In January Dylan worked a total of 35 hours, in February he worked 45.5 hours – by what percentage did Dylan’s working hours increase in February?

To tackle this problem first we calculate the difference in hours between the new and old numbers.  45.5 – 35 hours = 10.5 hours.  We can see that Dylan worked 10.5 hours more in February than he did in January – this is his increase.  To work out the increase as a percentage it is now necessary to divide the increase by the original (January) number:

10.5 ÷ 35 = 0.3

Finally, to get the percentage we multiply the answer by 100.  This simply means moving the decimal place two columns to the right.

0.3 × 100 = 30

Dylan therefore worked 30% more hours in February than he did in January.
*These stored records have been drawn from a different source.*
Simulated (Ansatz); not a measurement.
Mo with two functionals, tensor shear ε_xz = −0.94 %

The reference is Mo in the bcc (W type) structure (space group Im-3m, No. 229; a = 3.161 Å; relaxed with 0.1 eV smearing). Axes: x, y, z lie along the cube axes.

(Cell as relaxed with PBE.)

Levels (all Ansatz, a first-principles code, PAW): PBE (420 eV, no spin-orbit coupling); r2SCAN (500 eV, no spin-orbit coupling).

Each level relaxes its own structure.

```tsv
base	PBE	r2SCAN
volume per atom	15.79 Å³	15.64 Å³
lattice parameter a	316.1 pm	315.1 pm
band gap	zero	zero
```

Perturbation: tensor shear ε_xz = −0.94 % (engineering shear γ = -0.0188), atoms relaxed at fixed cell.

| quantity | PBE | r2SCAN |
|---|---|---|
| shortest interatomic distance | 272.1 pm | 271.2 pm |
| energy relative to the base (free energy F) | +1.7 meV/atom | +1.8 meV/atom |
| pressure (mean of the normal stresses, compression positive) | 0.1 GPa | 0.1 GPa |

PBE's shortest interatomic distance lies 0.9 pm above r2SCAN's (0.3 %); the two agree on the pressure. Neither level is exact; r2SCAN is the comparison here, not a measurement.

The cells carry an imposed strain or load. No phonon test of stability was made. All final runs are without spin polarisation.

In March Dylan worked 35 hours again – the same as he did in January (or 100% of his January hours).  What is the percentage difference between Dylan’s February hours (45.5) and his March hours (35)?  You may think that as there was a 30% increase between Dylan’s January hours (35) and February (45.5) hours that there will be a 30% decrease between his February and March hours.  This assumption is incorrect – let’s calculate the difference.

First calculate the decrease in hours, that is: 45.5 – 35 = 10.5

Then divide the decrease by the original number (February hours) so:

10.5 ÷ 45.5 = 0.23 (to two decimal places).

Finally multiply 0.23 by 100 to give 23%. Dylan’s hours were 23% lower in March than in February.

Sometimes it is easier to show percentage decrease as a negative number – to do this follow the formula above to calculate percentage increase – your answer will be a negative number if there was a decrease.  In Dylan’s case the decrease works out at -15.5.  -10.5 ÷ 45.5 = -0.23.  -0.23 × 100 = -23%.